# Two independent events

https://arbital.com/p/two_independent_events

by Tsvi BT Jun 15 2016 updated Jun 16 2016

What do [a pair of dice], [a pair of coins], and [a pair of people on opposite sides of the planet] all have in common?

$$\newcommand{\bP}{\mathbb{P}}$$

[summary: $$\newcommand{\bP}{\mathbb{P}}$$ We say that two [event_probability events], $A$ and $B$, are independent when learning that $A$ has occurred does not change your probability that $B$ occurs. That is, $\bP(B \mid A) = \bP(B)$. Another way to state independence is that $\bP(A,B) = \bP(A) \bP(B)$. ]

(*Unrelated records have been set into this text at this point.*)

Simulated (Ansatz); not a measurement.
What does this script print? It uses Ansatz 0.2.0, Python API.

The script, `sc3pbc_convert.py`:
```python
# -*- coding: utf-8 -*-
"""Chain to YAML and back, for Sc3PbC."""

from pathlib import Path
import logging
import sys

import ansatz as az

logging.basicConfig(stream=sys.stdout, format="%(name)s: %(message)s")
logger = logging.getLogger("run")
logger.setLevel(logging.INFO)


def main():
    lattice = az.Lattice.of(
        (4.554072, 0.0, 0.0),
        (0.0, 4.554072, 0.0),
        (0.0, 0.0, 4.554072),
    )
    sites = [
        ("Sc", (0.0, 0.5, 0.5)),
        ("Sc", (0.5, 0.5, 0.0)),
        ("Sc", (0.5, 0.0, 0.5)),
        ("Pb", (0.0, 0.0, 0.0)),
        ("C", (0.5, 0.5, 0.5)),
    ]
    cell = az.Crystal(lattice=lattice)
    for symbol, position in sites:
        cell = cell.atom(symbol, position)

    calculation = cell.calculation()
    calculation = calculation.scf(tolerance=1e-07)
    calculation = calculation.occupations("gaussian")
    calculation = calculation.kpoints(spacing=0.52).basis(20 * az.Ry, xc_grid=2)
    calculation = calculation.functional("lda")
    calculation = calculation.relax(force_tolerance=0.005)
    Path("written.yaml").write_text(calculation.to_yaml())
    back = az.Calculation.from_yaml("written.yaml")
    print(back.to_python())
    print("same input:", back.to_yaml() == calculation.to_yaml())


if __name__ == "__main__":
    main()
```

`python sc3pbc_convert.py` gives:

We say that two [event_probability events], $A$ and $B$, are independent when learning that $A$ has occurred does not change your probability that $B$ occurs. That is, $\bP(B \mid A) = \bP(B)$. Equivalently, $A$ and $B$ are independent if $\bP(A)$ doesn't change if you condition on $B$: $\bP(A \mid B) = \bP(A)$.

Another way to state independence is that $\bP(A,B) = \bP(A) \bP(B)$.

All these definitions are equivalent:

$$\bP(A,B) = \bP(A)\; \bP(B \mid A)$$

by the [chain_rule_probability chain rule], so

$$\bP(A,B) = \bP(A)\; \bP(B)\;\; \Leftrightarrow \;\; \bP(A)\; \bP(B \mid A) = \bP(A)\; \bP(B) \ ,$$

and similarly for $\bP(B)\; \bP(A \mid B)$.